What would the holiday season be without food? At Chuseok, tables overflow with delicious treats. Visitors to Seoul can try many Chuseok treats at restaurants
and holidays festivals in Seoul.
Korean BBQ such as galbi (grilled beef ribs) and samgyeopsal (grilled pork belly) is popular in Korea and the world over. Korean BBQ is beloved in Korea, but on holidays such as Chuseok, galbi jjim (braised short ribs) is often served as part of the holiday meal. Galbi jjim is a classic holiday dish that's as tasty as it is filling. The cooking method for galbi jjim is somewhat similar to Western-style stews. Beef ribs are cooked in a large pot over a low flame with soy sauce, vegetables, and seasonings. Galbi jjim is cooked for hours, which allows the soy sauce and seasonings to infuse the beef and vegetables with a deep flavor. Galbi jjim has a distinct sweet and savory profile that is similar to grilled galbi. Though most locals will be enjoying galbi jjim at home during the holidays, tourists can dine at one of the capital's many galbi jjim restaurants and have their own Seoul holiday meal.
Japchae (stir-fried glass noodles and vegetables) is a perfect complement to a holiday meal. Japchase is served on birthdays and special occasions and it's a favorite dish of many Koreans and non-Koreans alike. Japchae is made by stir-frying glass noodles, beef, and generous portions of vegetables. Glass noodles turn clear when cooked (hence the name) and they're known for their chewiness. When combined with savory beef and seasoned vegetables, it makes for an unbeatable combination. Diners may be familar with japchae as a banchan (side dish); small servings of japchae are sometimes offered as a side dish in restaurants. Visitors to Seoul can enjoy japchae at traditional markets like Gwangjang Market as well as at the many restaurants where it's served as banchan.
Jeon (savory pancakes) are served at meals on holidays and other special occasions, but they're so delicious and easy to prepare that jeon are quite often served in everyday meals too. There is no limit to the variety of jeon that can be found in Korean food, but some of the most common jeon at Chuseok are sausage, squash, seafood, and pepper. Jeon are made by coating vegetables and other ingredients in a light flour batter, then frying them until done. At Chuseok, families will labor in the kitchen and make large quantities of various jeon for everyone to enjoy. Travelers can try jeon at food stalls, traditional markets like Tongin Market, and restaurants.

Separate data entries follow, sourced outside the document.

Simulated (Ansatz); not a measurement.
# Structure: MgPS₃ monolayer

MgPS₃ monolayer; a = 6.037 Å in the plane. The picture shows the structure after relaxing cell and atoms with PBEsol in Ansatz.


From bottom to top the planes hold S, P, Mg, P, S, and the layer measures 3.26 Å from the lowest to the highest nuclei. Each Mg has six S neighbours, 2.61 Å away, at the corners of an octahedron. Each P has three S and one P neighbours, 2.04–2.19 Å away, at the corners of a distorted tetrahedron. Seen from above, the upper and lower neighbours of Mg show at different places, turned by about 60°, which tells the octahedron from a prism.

Namul (seasoned vegetables) are a staple of any Chuseok meal. There is a huge variety of namul that are used in Korean cuisine, but there are three namul that are most commonly cooked. Spinach, doraji namul (seasoned bellflower roots), and gosari namul (seasoned bracken) can be found in most Korean households at mealtimes as well as many restaurants as banchan (side dishes). They're tasty on their own, mixed with rice, or as a side dish to an entree like galbi jjim. Namul are typically lightly seasoned, then cooked or used as ingredients in other dishes such as soups and stir-fries. Visitors can purchase and taste namul at traditional markets, restaurants, and large supermarkets all over the city.
Sikhye is a traditional rice-based drink that is sweet and refreshing. Typically served cold and enjoyed as a non-alcoholic digestif, sikhye comes with floating rice grains and is usually garnished with pine nuts and dried jujubes. The traditional way to drink sikhye is from a bowl, rather than a glass. Many Korean families will serve sikhye at Chuseok in this fashion. Though sikhye is a popular autumn drink, it can be found in many places in Seoul. Visitors to Seoul who want to try sikhye can stop by a cafe or a jjimjilbang (Korean spa). Fans of K-dramas may be familiar with sikhye as it often makes an appearance on TV shows in scenes filmed at jjimjilbang. Have a taste of this typical holiday drink during a visit to Seoul!